Listening to what
Saint Matthew has to say
by
Damien F. Mackey
In this three-part article we attempt to
learn what Matthew the Evangelist himself
had intended with regard to certain
challenging aspects of his Gospel.
Part One: The Structure of Matthew’s Gospel
Bernard Sadler started the ball rolling aright when
he, in The
Structure of Matthew (“For Mary Immaculate,
Blessed Virgin, Mother of God, Queen of Evangelists”), sought to learn from Matthew himself what was the
Evangelist’s intended structure for his Gospel, as Bernard put it, “to explain
the basic structure Matthew used composing his gospel”. Bernard wrote (www.structureofmatthew.com):
Introduction
The structure of
Saint Matthew’s gospel has long remained obscure. Scholars believe that Matthew
wrote his gospel in a Semitic language, probably Hebrew. We do not know what
his manuscript looked like because the original and any copies that may have
been made from it have been lost. A Greek language version was made, some
scholars think by Matthew himself, and that too has been lost. But copies of
this Greek version, of uncertain degrees of relationship, have come down to us.

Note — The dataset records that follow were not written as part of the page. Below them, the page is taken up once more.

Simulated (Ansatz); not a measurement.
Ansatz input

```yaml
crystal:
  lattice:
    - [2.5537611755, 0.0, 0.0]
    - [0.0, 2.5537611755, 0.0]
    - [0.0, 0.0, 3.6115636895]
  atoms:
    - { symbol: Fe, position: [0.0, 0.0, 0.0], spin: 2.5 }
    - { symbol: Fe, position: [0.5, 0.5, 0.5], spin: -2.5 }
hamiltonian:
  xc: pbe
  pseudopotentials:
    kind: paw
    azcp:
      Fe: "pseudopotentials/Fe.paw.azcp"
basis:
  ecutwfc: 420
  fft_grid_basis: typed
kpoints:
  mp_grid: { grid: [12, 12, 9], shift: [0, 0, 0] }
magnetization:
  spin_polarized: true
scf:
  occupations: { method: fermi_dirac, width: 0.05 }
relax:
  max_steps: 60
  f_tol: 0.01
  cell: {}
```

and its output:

These early Greek versions seem not to show any structure, and editors since
have offered a wide variety of suggestions. The familiar division of the gospel
into 28 chapters made in the 13th century and the further division into verses
made in the 16th century do not help. They are indispensable today for
reference purposes, and are retained here, but they tell us little about the
gospel structure.
Understanding
the structure of the gospel and how Matthew ordered the various parts to each
other and to the whole is important, because unless this structure is correctly
understood what Matthew is saying is likely to be misunderstood. Understanding
the gospel’s structure will not prevent readers or commentators making errors
of interpretation but misunderstanding the structure certainly will not help.
The purpose of
this book is threefold: to explain the basic structure Matthew used composing
his gospel; to present outlines showing how this basic structure is found
throughout the gospel; and to provide a gospel text laid out using those
structures.
Basic structure
Now, contrary to
modern perceptions, early Greek versions do show the structure—but not the way
modern readers expect. Matthew wrote his gospel in paragraphs grouped into
larger symmetrical units called chiasms. A chiasm is a passage of several
paragraphs (or other units) so written that the last paragraph of the chiasm is
linked to the first paragraph, the second-last paragraph is linked to the
second paragraph, and so on. It is the linking of paragraphs this way that
binds them together as a chiasm. A chiasm usually has a freestanding central
paragraph about which the others are arrayed. Chiasm is the only structure
Matthew used in his gospel.
The linking of
the paragraphs of a chiasm is done by parallelism. Parallelism consists in the
repetition of words or phrases. A differently inflected form of a word may be
used and occasionally a synonym is used; for example, Matthew uses the word
treasures in 6:19 and repeats it in 7:6 as pearls. Sometimes two words are
repeated in reverse order to produce what is called inverted parallelism.
There are other
kinds of chiasms and other uses of parallelism in Hebrew literature but here we
are considering only those Matthew used to shape his gospel. ….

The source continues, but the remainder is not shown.